There seems to be surprisingly little discussion on what seems to me an important topic and one which, IMHO, is being implemented in a manner that seems to me way off the mark. An apology if this is a topic that is already on the forum, however I have not found an existing discussion. If there is one perhaps someone can point me at it in a reply and I will contribute there instead.
I am referring to the addition of new login providers with the advent of DNN 6.2. The only posts I have found about it is this: http://www.dotnetnuke.com/Resources/F...
And this
http://www.dotnetnuke.com/Resources/F...
There are two aspects which concern me about how this is being approached by the developers at the moment:
- 1. The implication that each login provider (twitter, Facebook, Google ) etc. creates its own user identity in the system when used to register
- 2. The inability to upgrade an existing site to 6.2+ and allow the use of an alternative login provider for existing users.

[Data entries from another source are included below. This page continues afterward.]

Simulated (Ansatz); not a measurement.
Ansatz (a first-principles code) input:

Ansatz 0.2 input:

Why does this concern me? Simple, because not only does it not help with what is, to me, the biggest single issue with using DNN in the real world, it actually makes things worse. What is the biggest real-world issue? Once again simple, the fact that ordinary people (not us nerdy-type system administrators) CANNOT remember their username and password. That’s it, full stop. I’ll repeat: The biggest issue any my customers have with their DNN sites is that their end-users consistently fail to login as they don’t remember their user name.
Visualise it from the end-users’ point-of-view: they arrive at the login page and have to think “is my login on this site my first name, my surname plus initials, my email, something else?” Now think what happens if they get there and now there’s a Facebook option, Google option and so on. Not unreasonably, they would expect each of these options to be useable and lead to the same result –they get logged on as the same person. And this is not what has been implemented– instead they are going to have to remember not only a username but also which method they used to register – which is why I say this makes things worse not better. Most of them will inevitably finish up with multiple accounts on the site only one of which will be the ‘real’ one and have the correct security roles.
My heart lept with joy when I found the ‘use email address as username’ setting on my first DNN 6.2 test site. “At long last”, I thought, an answer. Wrong. I turned it on, went to login (in a separate browser, I’m not daft! :) ) typed in the email for my admin account and got rejected. I had to type in the username instead, not the email. So then I registered a new user – and sure enough I was only offered email and was only able to login that user using email. A quick glance at the Users table revealed why – all accounts before the setting change had a username and an email – any account created after had only a username (in email format) copied from the email address.
Here’s how, IMHO, it should work. A user account should be identified by a single primary key – the UserID. Each of the available login methods (and any new ones you add) should have a column (or columns if necessary) in this table that records the details for that method for that user. The profile should have the ability to have associated with it the login details for each login provider implemented on the site. The username column just becomes another provider’s login details column, not a key field in its own right as it seems to be at present. Regardless of which login method a user chooses they get the same account.
I believe it is absolutely essential that this or a very similar approach be implemented ASAP, otherwise we are just going to finish up with a dog’s breakfast solution.
Comments please – and if this is not the right stage how do I present this view to the development team?